"Drill, Baby, Drill?" That's What Got Us Into This Oily Mess

"Drill, baby, drill" isn't working out so well for America.

As I write this on Friday in Washington, BP workers are lowering a 100-ton box into 5,000 feet of water, desperately attempting to cap a catastrophic oil leak in the Gulf of Mexico.

"Leak" isn't really a good word for what's happening, though. More like a deluge: over 200,000 gallons a day have been poisoning the Gulf since April 20, killing wildlife, threatening the economy, and jeopardizing the livelihoods of countless fishermen and tourism industry workers. The "cures" - chemical dispersant and controlled burning - are arguably as harmful as the malady. This, of course, is on top of the 11 workers who tragically lost their lives when the Deepwater Horizon oil rig exploded, unleashing one of our country's worst oil spills since Exxon Valdez in 1989.

BP has made it clear that the cap attempt, untested in deep water, is not a cure-all - and could be a failure.

Talk about managing expectations!

Untested? Failure? This is not how Americans should have to think about their economic and energy security. Watching this saga unfold - while its costs add up, ever higher - it seems unbelievable to me that any elected leader would fight attempts to fast-track sourcing of clean, renewable energy on a large, ambitious scale.

It's not that Americans don't want clean energy. In fact, over 80 percent of Americans say they would buy it, and there are currently a dozen offshore wind projects in various stages of development across the U.S. One such project, Cape Wind, was approved last Wednesday by Interior Secretary Ken Salazar - a huge victory for supporters of renewable energy adoption.

Cape Wind is groundbreaking. It will be the first offshore wind farm in North America, launching the United States into the renewable big leagues (much of Europe has embraced on- and offshore wind, and China is nearing completion of its first offshore project). Cape Wind will comprise 130 turbines that will generate enough clean energy to power 150,000 homes in Massachusetts. What an incredible visual representation of America's clean energy future!

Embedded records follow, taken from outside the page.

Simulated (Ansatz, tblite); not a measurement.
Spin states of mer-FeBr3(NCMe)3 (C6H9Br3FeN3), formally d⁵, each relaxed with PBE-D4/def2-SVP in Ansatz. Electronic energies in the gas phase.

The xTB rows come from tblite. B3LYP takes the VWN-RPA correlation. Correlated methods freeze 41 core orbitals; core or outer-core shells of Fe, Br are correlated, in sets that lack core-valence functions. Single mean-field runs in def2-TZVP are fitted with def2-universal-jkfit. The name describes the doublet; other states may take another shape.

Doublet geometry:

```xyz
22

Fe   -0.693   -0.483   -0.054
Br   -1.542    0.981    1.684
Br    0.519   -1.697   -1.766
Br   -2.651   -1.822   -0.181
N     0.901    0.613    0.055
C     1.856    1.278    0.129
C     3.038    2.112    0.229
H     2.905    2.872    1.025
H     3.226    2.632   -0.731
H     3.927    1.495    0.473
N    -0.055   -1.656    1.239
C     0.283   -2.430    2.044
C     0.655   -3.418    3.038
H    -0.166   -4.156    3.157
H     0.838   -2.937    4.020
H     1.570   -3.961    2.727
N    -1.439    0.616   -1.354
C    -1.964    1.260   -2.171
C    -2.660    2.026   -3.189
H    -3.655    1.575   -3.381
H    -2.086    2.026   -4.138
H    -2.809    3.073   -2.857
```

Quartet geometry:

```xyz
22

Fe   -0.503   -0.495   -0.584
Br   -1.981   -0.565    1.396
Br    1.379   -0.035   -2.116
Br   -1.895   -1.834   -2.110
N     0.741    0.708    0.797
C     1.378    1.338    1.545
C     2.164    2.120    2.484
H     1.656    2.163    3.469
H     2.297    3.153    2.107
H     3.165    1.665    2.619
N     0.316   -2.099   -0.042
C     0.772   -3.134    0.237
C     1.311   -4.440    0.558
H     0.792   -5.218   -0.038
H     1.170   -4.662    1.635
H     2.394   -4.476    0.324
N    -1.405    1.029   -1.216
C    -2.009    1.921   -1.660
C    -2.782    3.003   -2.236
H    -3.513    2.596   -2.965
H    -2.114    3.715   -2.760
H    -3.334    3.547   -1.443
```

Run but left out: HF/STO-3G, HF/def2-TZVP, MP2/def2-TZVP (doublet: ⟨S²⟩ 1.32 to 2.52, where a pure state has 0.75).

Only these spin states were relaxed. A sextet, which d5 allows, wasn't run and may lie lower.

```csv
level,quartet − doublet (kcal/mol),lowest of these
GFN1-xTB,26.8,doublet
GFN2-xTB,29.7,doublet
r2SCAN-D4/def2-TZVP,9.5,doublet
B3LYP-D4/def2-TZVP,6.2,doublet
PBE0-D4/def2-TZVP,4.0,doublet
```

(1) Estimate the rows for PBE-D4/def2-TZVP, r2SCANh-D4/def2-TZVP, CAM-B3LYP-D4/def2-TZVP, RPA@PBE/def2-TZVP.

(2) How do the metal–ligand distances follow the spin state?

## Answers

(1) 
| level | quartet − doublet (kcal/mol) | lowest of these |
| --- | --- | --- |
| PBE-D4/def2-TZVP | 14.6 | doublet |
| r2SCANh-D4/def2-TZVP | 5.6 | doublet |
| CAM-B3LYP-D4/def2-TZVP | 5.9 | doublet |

Unfortunately, not everyone thinks so. Wealthy property owners spent $2 million on lobbyists to fight the wind farm's approval, arguing it would harm wildlife and destroy the pristine views from their vacation homes near Nantucket Sound. Nearly a decade passed as the complaints piled up, wasting valuable time.

When we most needed strong, progressive leadership, the late Sen. Edward Kennedy - and his nephew, noted eco-activist Robert F. Kennedy Jr. - disappointingly joined the anti-Cape Wind chorus. Why? The Kennedy family's compound overlooks the historic sound, and they felt the turbines would be an eyesore.

I don't know about you, but I think a spreading slick of oil -- so big it's visible from space - is the real eyesore. As for wildlife, the BP disaster is doing documented, irreversible harm. It took nine years for Cape Wind's approval, during which time the number of new offshore drilling permits tripled. And if you think gasoline is expensive now, consider that no matter how much oil we pull up from American land and water, we will never be able to replenish that oil once it's gone. How much longer can America afford this reluctance to embrace renewable energy on a mass scale?

Quoted in the Washington Post shortly after Cape Wind's approval, the project's CEO, Jim Gordon, was quick to bring up the BP oil fiasco:

"It gives the nation pause to reflect on, really, what are our energy choices, and how are we going to live with them? ... Every energy project has some impact. This was never about a choice between Cape Wind or nothing."

As Americans, we're lucky to have the choices that come with prosperity. It shouldn't take an epic man-made disaster like the BP oil spill to help us make the right ones.